Now, fast forward many different versions of Call of Duty later and the beat ‘em up genre has been brought back to life from indie developer QUByte Interactive with their latest title, though Steam folks know it well, 99Vidas.
The general feel to 99Vidas is that of old school action titles. You play as one of four characters (King, Izzie, Fries and Oak). Each character comes packed with their own personality, as well as their own special moves. My time with 99Vidas was spent with King, a feline/human mix that brought about terrible waves of destruction, as well as some freaky water statue that would destroy anything on screen. His personality and unique way to fight shined through the game from level to level. He was well represented and QUByte made sure to make his every bit a unique experience for gamers. Much like Final Fight or Streets of Rage, allowing for different characters with different personalities to exist was enough for players to get hooked into the game, as well as establish their favorite characters to play with during gameplay. Favorites are important to connect to gamers, as that will connect them with the game itself.

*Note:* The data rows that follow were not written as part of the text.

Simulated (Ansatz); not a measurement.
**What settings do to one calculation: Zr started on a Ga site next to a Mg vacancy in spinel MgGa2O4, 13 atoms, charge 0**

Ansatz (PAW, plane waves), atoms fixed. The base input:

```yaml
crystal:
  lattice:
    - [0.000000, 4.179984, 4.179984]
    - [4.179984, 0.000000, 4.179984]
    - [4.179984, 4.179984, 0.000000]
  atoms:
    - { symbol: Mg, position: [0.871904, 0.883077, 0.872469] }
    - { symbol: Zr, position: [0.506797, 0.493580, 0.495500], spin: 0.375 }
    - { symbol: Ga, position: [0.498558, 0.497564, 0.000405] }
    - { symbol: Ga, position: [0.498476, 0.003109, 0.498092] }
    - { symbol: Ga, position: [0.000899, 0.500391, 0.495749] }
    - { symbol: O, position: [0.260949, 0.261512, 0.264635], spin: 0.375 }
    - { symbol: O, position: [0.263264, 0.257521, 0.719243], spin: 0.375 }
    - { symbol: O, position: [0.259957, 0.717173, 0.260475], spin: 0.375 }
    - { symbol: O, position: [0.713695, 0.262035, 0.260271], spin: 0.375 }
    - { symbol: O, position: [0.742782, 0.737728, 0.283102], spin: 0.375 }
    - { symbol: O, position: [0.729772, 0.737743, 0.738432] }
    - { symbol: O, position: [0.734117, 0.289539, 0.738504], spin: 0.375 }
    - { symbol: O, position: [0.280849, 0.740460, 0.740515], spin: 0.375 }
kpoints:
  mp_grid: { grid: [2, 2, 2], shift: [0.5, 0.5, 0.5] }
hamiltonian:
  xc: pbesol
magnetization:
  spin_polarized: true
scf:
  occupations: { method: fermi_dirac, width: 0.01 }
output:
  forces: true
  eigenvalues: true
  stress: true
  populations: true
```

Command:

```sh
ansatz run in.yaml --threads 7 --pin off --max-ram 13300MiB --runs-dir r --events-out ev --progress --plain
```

My journey with King involved going down multiple streets and taking care of baddie after baddie. By the way, the 99Vidas (lives) isn’t about your lives, rather its about how many lives you take in the game. As you progress down the violent streets against an unknown enemy of power, the number of lives decreases as you take out bad guys. At some point in the number decreasing, you’re going to run into a boss that is unique and tough to battle. The first such boss is a game store owner that is tough as nails to take down…if you don’t read his patterns right. Every boss, like it was back in the 80s/90s games, has a pattern of attack. Your job is to figure the pattern out and take the boss out. Simple? Of course, but you will certainly see some frustration during the ‘figure it out’ stage of the boss, especially when you realize there are no continues. It’s like a Dark Souls version of a beat ‘em up. Enjoy that very much.
With that said, the bosses are damn creative and funny. The first boss is a hoot, especially with some clever dialogue attached. QUByte did a good job of separating the boss from the minions, which makes for a perfect beat ‘em up experience.
Now, speaking of minions, you should know that as you take out bad guys that you get a lot of repetitive baddies, so don’t be surprised if there isn’t too much variety from level to level. We’re talking about 7-8 initial henchmen coming at you over and over again per level, so again, you’re going to see some repeats. I know that’s going to burden some intellectual gamers out there that require unique and always fresh fighting stimulations, but QUByte Interactive captured exactly what was beat ‘em ups back in the genre’s heyday. I think there were only 5-7 different minions in Streets of Rage, though their clothing color changed to keep it fresh. In short, QUByte Interactive represented the genre perfectly, but I’m sure this will not translate well to those who didn’t initially experience it when it was popular. I think it should be noted that QUByte did a superb job of making those small variety of baddies different and visually engaging. For example, there’s nothing quite as cute/humorous/terrifying than a man dressed as a frog literally hopping to you to kick your ass. You’ll get quite the chuckle, if nothing else.
Shifting gears to actual level design, it’s pretty much on par, at least in movement, with each other, though the scenery in each level is going to change to keep it visually intriguing. Going back to the start, because I don’t want to spoil too much, you’ll go from neighborhood to a bridge to neon lit streets of a downtown area. Visually it is different from place to place, but the actual movement areas and structure carry the same feel from each environment to the next. The visuals do help to distinguish progression and keep the game graphically interesting, which is fine by me. Again, much like the repetitive baddies, I know people are going to raise ridiculous flags in what is perceived as not thinking outside the box from the developers, but again I must credit QUByte for sticking true to the genre and its past. This is exactly how beat ‘em ups would have been made back in the day. There’s something to be said about being respectful to where everything in your game originally comes from in the genre it was born.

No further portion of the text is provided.